Jose de Francisco is a Senior Creative Director at Nokia Software Group. His 20+ year experience encompasses global award-winning projects that entail multi-disciplinary leadership responsibilities. Jose is a Distinguished Member of Technical Staff (DMTS) and has worked with Bell Labs on next generation platforms for mobile networks.

He is a Member of the Advisory Board at MIT’s Institute for Data Systems and Society (IDSS) and is the recipient of an MBA in International Marketing and Finance (MBA/IMF) from Chicago’s DePaul University as a Honeywell Europe Be Brilliant Scholar. Jose also holds a postgraduate degree in Human Factors Engineering from BarcelonaTech (UPC) and developed his passion for innovation at Massana Art &Design Center’s Industrial Design program. His thoughts and endeavours can be followed on innovarista.org.


JC Grubbs

DON’T BE DIGITAL

“The motivation to make our businesses more digital often cause us to miss the mark. Business transformation, and “being digital”, isn’t about technology, it’s about becoming more human.”

“In this presentation I’d like to share what I believe should be the driving forces for any company in this era of technology, data, and sometimes noise. Together let’s explore how we translate our humanity into the things we create.”

JC Grubbs is the CEO and founder of DevMynd, a strategy, design, and custom technology firm in Chicago and San Francisco. He has spent his career working to improve the way that technology is designed, built, and delivered. With a focus on human-centered and inclusive design, his company has worked to solve meaningful challenges for organizations like the Department of Defense, Motorola Solutions, Verizon, and AbbVie.


Iana Kouris

EMPLOYEE EXPERIENCE

“Employee experience (EX) is recognized as a key competitive advantage and a prerequisite to deliver outstanding user experience (UX) and customer experience (CX). Companies that invest in EX outperform those that don’t in terms of financial and operational results.”
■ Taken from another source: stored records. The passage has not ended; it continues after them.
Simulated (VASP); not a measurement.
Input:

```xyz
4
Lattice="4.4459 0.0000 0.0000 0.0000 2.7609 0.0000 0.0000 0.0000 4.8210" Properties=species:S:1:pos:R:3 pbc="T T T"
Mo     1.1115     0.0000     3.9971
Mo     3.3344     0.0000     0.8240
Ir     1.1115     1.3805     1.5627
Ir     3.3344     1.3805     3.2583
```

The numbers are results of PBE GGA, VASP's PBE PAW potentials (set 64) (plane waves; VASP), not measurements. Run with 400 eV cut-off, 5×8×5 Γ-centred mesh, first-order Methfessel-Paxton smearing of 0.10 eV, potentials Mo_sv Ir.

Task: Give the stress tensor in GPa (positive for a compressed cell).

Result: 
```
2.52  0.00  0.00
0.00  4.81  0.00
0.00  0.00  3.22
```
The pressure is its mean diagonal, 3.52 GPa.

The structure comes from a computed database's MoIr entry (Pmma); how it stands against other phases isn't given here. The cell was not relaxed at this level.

“Together with Human Resources (HR) colleagues, we have embarked on a journey to make HR our Chief Employee Experience Office. We are applying a Service Design approach, which is revealing human-centered perspectives as we look into our processes and tools from the employee & line manager point of view.”

“User interviews and workshops identified key pain points and game-changing ideas to take EX to new levels: aadequate digital channels and user interfaces are of the essence. The question that we are currently working on and will openly discuss in this session is: “how might we provide the most insightful & engaging digital experience to further personal & career development?”

As a Design Lead at Nokia, I am driving design-led transformation across the company by applying design approach to management and technology challenges. I believe that design is and will remain central for our future, infusing human focus, accelerating learning and fostering collaboration. I have 10+ years of experience in business and creative roles in Telecommunication, High Tech and management consulting, including 5+ years with McKinsey & Company Inc. My education background spans between Business, Mathematics, Philosophy, Fine Arts and Music.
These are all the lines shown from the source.